Pastoral pastime of pigeon racing faces high anxiety over crime spree
Pastoral pastime of pigeon racing faces high anxiety over crime spree
RANST, Belgium (AP) — Belgium’s once pastoral pastime of pigeon racing has come to this: Drones swoop over lofts where valuable pigeons are housed to look for security weaknesses, laser sensors set off alarms at night and cameras linked live to mobile apps keep potential thieves at bay — 24/7.
That’s what happens when the fast-flying fowl — which in a bygone era were, at best, the toast of local bars — have turned into valuable commodities. The most expensive bird to come out of the top pigeon racing nation in the world fetched 1.6 million euros ($1.65 million) a few years ago.
No wonder the sport is grappling with an unprecedented spree of unsolved pigeon pilfering that has hit several of the best birds in the business.

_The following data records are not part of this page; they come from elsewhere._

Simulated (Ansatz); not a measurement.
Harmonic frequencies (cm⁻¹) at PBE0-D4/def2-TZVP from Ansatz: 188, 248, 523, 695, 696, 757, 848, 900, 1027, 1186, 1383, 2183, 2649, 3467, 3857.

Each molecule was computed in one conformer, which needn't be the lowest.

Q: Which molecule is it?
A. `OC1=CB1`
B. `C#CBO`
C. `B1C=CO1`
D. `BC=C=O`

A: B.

This winter season is “extreme,” Pascal Bodengien, the head of the Belgian Pigeon Racing Federation, told The Associated Press. “Not a week goes by without a theft somewhere.”
In one loft, an estimated 100,000 euros ($102,900) worth of pigeons were stolen last week. Overall, no arrests have been made. Prices per bird, said Bodengien, “can vary from 1,000 to 100,000 euros ... and that is what they are after.”
Exact statistics on losses are often not available because the reporting and police investigations are not centralized.
The emotional loss often weighs heaviest of all. The sport involves daily care, over decades, and the rustling of feathers combined with the tranquil cooing often gives breeders a haven of peace in their otherwise bustling lives and a measure of pride if their birds are winners.
Frans Bungeneers is a breeder of champions. He started at age 8 and is still going strong in his 60s. His life got one of its biggest jolts in November 2016 when thieves broke into his garden shed and took away just about all his top pigeons in a heist of some 60 overall.
“It was such an incredible blow for me. I can tell you honestly, I cried like a little boy because my life’s work was completely destroyed,” Bungeneers said outside his loft where he had to restart his breeding and racing almost from scratch. “I was — I was broken,” he said. “If you have those successes and those birds are then taken away. You know that it takes years.”
He never got his birds back even though the thieves were caught in Romania and convicted in Belgium. He never saw the 400,000 euros ($410,000) in damages he was awarded because the criminals were ruled insolvent. It makes this winter’s string of high profile theft all the more poignant since he knows what it means to each of them.
For pigeons involved in a heist, the racing is done. Without proper documentation, one cannot get away with winning a big race and not be double and triple checked. That door is closed to thieves. The birds cannot be taken to auctions, where prices for top birds regularly veer into the five figures and sometimes into six figures.
“The only option open to them is breeding. They cannot take it any place, they cannot go to China, so we suspect that they are going to the East Bloc countries,” as was the case with Bungeneers’ birds, said Bodengien. Still, with no clear lead out there, apart from some grainy infrared video and other sketchy information, “no one really has an overall view on it.”
Bungeneers, who was a police officer until his retirement last year, decries the lack of overall, joint investigations and the fact that often the pricy pigeons are seen in the same light as runaway poultry and deserve the same level of investigation. He said it was like comparing a farmhouse pony to a champion thoroughbred.
“I remember a colleague of mine who went into the prosecutor’s office and the magistrate said: ‘gentlemen, what are we going to do? Start prosecuting the theft of chickens, rabbits and pigeons?’”
So now, the pigeon racing federation is warning its members to be extra careful — to the point of not talking to strangers about their hobby.
“If you see that something is happening around the house or around the coops, or see cars that don’t really belong there, immediately note down the license plate, take photos, and possibly call the police,” said Bodengien. “It is really a call that we need to do something about this.”
But for Bungeneers that is also a sign that a way of life is being lost. Instead of the bliss of watching their birds swoop overhead, they have to warily watch over their shoulder to see if someone is near the loft.
“Cameras, sensors, alarms. All the time, when you go somewhere you have to look at your app to check the cameras,” he said. “If there is an alarm, or sometimes the alarm detection goes off and you go check the sheds. And that gives you turmoil.”
“You have to invest thousands of euros in your own hobby to keep potential thieves away,” he added. “For many people, that is too much and they drop out.”